Jay K. Kochi

The broad varieties of organic and organometallic reactions merge into a common unifying mechanism by considering all nucleophiles and electrophiles as electron donors (D) and electron acceptors (A), respectively. Comparison of outer-sphere and inner-sphere electron transfers provides the thermochemical basis for the generalized free energy relationship for electron transfer (FERET) that has wide predictive applicability to organic and organometallic reactions such as electrophilic aromatic substitutions, olefin additions, organometallic cleavages, etc. The FERET is based on the conversion of the weak nucleophile-electrophile interactions extant in the ubiquitous electron donor-acceptor precursor complex [D:A] to the radical ion pair [D⁺, A^-], for which the free energy change can be evaluated from the charge-transfer absorption spectra. FERET analysis thus indicates that the charge-transfer ion-pairs [D⁺, A^-] are energetically equivalent to the transition states for nucleophile/electrophile transformations. The behavior of such ion pairs can be directly observed immediately following the irradiation of the charge-transfer bands of various EDA complexes with a 25-ps laser pulse. Such studies confirm the radical ion pair [Arene⁺, NO₂] as a viable intermediate in electrophilic aromatic nitration, as presented in the electron-transfer mechanism between arenes and the nitryl (NO₂⁺) electrophile.
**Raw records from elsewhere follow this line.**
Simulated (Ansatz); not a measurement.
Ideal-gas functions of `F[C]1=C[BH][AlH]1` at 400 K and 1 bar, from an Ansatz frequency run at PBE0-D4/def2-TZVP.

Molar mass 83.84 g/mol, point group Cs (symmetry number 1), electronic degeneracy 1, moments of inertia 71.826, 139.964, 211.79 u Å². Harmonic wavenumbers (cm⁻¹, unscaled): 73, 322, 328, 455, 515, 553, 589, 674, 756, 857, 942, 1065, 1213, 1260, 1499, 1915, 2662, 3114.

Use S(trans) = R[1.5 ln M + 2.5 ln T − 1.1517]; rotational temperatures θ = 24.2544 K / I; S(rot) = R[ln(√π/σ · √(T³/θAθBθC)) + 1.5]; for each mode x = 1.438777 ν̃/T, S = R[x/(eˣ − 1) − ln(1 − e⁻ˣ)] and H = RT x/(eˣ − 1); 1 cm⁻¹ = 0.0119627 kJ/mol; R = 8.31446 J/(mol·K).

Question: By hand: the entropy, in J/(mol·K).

The ability of organometallic species to undergo ready oxidation also constitutes an important facet to their utility as ultimate reagents in organic synthesis and as reactive intermediates in catalytic organic reactions. Thus, the prototypical Grignard addition to carbonyl groups and Grignard coupling with akyl halides represent, in their most fundamental constructs, the oxidation of the nucleophilic organomagnesium reagent. The different electron donors (D) and acceptors (A) are:

Electron donor (D)
Anions
Reductant
Nucleophile
Base (Brønsted, Lewis, HSAB) (Electron rich)

Electron acceptor (A)
Cations
Oxidant
Electrophile
Acid
(Electron poor)

the above constitute reactant pairs that are traditionally considered with more specific connotations in mind, such as nucleophiles and electrophiles in bond formation, reductant and oxidant in electron transfer, bases and acids in adduct production, and anion and cations in ion-pair annihilation. In the latter case, the preequilibrium formation of contact ion pairs has its counterparts that are variously described as an encounter complex, a non-bonded electron donor-acceptor complex, a precursor complex, or a contact charge-transfer complex. In order to illustrate the utility of the electron donor-acceptor concept as a unifying theme in the delineation of the organometallic reactions of anions and cations, representative examples are being examined.